IRS Raises Passport Revocation Threshold to $66,000 for 2026 Travel

IRS Raises Passport Revocation Threshold to $66,000 for 2026 Travel

2026-06-10 economy

Washington, Wednesday, 10 June 2026.
The IRS has increased the 2026 tax debt threshold triggering passport revocation to $66,000. Unpaid balances risk grounding international travel, and reversing State Department restrictions takes weeks.

The Mechanics of Passport Certification

Under a federal rule established in 2015, the Internal Revenue Service (IRS) possesses the authority to flag individuals with “seriously delinquent” tax debt to the U.S. State Department [1]. Once notified, the State Department retains the power to deny, restrict, or entirely revoke the taxpayer’s passport [1]. For the 2026 tax year, the IRS has adjusted this threshold upward to $66,000 [1]. This represents a notable climb from the 2025 threshold of $64,000 [2], marking a 3.125 percent inflation adjustment year-over-year.

The enforcement of these passport restrictions is actively upheld in the judicial system, as demonstrated by recent legal developments. On June 7, 2026, news broke that the Tax Court sustained an IRS passport certification against a taxpayer named Lloyd T. Spencer [2]. The IRS had issued a Notice CP508C to Spencer in March 2025, certifying a massive delinquent debt stemming from trust fund recovery penalties [2]. Spencer’s liabilities totaled approximately $1,609,355, alongside an additional $11,770 in interest [2].

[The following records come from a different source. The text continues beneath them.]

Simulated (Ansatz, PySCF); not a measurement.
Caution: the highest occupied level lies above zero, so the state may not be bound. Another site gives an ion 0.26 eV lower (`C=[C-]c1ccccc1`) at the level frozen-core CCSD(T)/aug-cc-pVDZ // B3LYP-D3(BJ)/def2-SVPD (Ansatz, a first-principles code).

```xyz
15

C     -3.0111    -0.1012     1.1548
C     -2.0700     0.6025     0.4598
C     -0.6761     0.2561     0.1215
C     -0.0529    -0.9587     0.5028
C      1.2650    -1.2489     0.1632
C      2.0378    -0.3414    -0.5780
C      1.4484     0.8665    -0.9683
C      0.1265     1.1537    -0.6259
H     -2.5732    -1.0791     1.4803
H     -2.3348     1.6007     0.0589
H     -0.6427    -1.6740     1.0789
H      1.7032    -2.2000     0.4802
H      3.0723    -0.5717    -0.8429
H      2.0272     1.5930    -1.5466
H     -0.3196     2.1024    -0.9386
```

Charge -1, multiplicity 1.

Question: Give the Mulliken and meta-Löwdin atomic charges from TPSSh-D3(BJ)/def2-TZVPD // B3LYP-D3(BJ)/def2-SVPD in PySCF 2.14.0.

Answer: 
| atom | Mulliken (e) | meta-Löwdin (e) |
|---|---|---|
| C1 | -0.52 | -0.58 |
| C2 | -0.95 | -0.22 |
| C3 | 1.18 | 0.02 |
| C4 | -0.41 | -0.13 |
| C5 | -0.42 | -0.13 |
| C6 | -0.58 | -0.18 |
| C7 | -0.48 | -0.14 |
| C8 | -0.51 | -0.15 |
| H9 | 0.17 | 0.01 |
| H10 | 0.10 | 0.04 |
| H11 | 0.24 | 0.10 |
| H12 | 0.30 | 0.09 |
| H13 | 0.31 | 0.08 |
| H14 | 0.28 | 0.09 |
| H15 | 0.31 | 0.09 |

Strategies for Resolution and Timing Challenges

Fortunately for taxpayers nearing the $66,000 danger zone in 2026, the IRS provides several avenues to prevent or reverse passport certification [1]. Individuals can resolve their outstanding balances by entering into a qualifying status, such as an approved Installment Agreement, an accepted Offer in Compromise, or by participating in the IRS Fresh Start Program before applying for or renewing a passport [1]. Alternatively, having a pending Collection Due Process hearing or a suspended collection status can also halt the State Department’s restrictions [1].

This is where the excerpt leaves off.